As it’s St Nicholas Day on December 6th in Slovakia or ‘Mikuláš’ in Slovak, let’s look at their take on the Christmas tradition!
On Mikuláš day, children in Slovakia receive fruit and sweets in their shoes which our Saint Nick character fills the night before, alongside an angel and a devil who can tell whether you’ve been good or bad! Sound a tad familiar?
Other Slovak traditions like keeping a live fish on Christmas Eve then eating it the next day might not be everyone’s choice way to celebrate the holiday of giving, but a hot mulled drink is certainly more palatable.
Every culture has a different approach to Christmas, but one thing that we all agree on is a good ol’ Christmas Market with lots of sweet treats and mulled drinks.
These are delicious potato pancakes, and you will see them at every other food stall in a Slovak market. They can be sweet or savoury. The most popular savoury options are cabbage and sausage filled pancakes or filled with Slovak cheese ‘Bryndza’. This old sweet tooth though loves the chocolate, Nutella and nuts fillings. Dinner could always be one savoury and one sweet option….
This is a meat roll, usually filled with chicken or pork, mustard and grilled onions and is extremely popular at a Slovak Christmas market. It literally translates as a gypsy roast but is in fact just a variation on a burger.
Keeping it simple, this is a grilled sausage that is normally served with mustard, and some bread. In Poland it would be referred to as Kielbasa.
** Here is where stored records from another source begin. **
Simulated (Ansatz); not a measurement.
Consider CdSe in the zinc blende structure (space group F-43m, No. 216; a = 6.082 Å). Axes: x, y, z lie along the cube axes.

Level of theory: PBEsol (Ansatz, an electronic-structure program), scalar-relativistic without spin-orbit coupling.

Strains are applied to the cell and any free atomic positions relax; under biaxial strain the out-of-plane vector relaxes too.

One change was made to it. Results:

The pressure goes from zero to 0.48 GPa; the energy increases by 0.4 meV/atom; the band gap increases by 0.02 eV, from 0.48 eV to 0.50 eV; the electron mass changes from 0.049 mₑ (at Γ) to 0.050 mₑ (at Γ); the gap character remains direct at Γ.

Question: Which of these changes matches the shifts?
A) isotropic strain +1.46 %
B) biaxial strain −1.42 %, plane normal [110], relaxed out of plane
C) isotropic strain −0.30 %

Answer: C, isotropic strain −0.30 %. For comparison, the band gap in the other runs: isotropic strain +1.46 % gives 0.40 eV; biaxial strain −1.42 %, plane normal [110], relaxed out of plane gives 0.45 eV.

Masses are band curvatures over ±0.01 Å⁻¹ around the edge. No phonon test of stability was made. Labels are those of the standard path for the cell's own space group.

This must be everyone’s favourite at any Central/Eastern European Christmas market… You may know it as Chimney Cake. This sweet pastry twisted around a wooden stick and coated in cinnamon, cocoa, vanilla or nuts is just heaven.
These are incredibly lovely, as something to eat at the market and as gifts. They are ginger bread biscuits that are decorated with pictures and baked in seasonal shapes
Now you will see a big crossover between Austrian and German and Hungarian influences as all countries share a common history at one point or another. The Strudel is one such crossover. Having not tried all strudel options the most common flavours are cream cheese and cherry, apple and nuts and cherry.
Honey wine or mead is a traditional alcoholic tipple you probably only ever see at Christmas markets. You’ll find it in Slovak markets under the name ‘medovina’ (honey wine) or Včelovina which has an even stronger honey taste. They come in different flavours too, cherry is a particular favourite. They are sweet and will certainly warm you up on a nippy winter’s day.
You might have guessed this is otherwise known as ‘Punch’ and it can either be an alcoholic or non-alcoholic hot drink, but it is always served with fruit and spices. There are so many different combinations of flavours – our new favourite is elderflower and mint! It doesn’t have the overwhelming sweetness of mead, making it a bit more of a crowd pleaser.
The pinnacle of hot beverages at Christmas markets is mulled wine. You’ll see it at every Slovak market and it doesn’t always need to be red, it can be white wine too, and served with fruits and cinnamon/star anise. Another little extra tip is to try a hot blackcurrant wine, which is a Slovak speciality and delicious!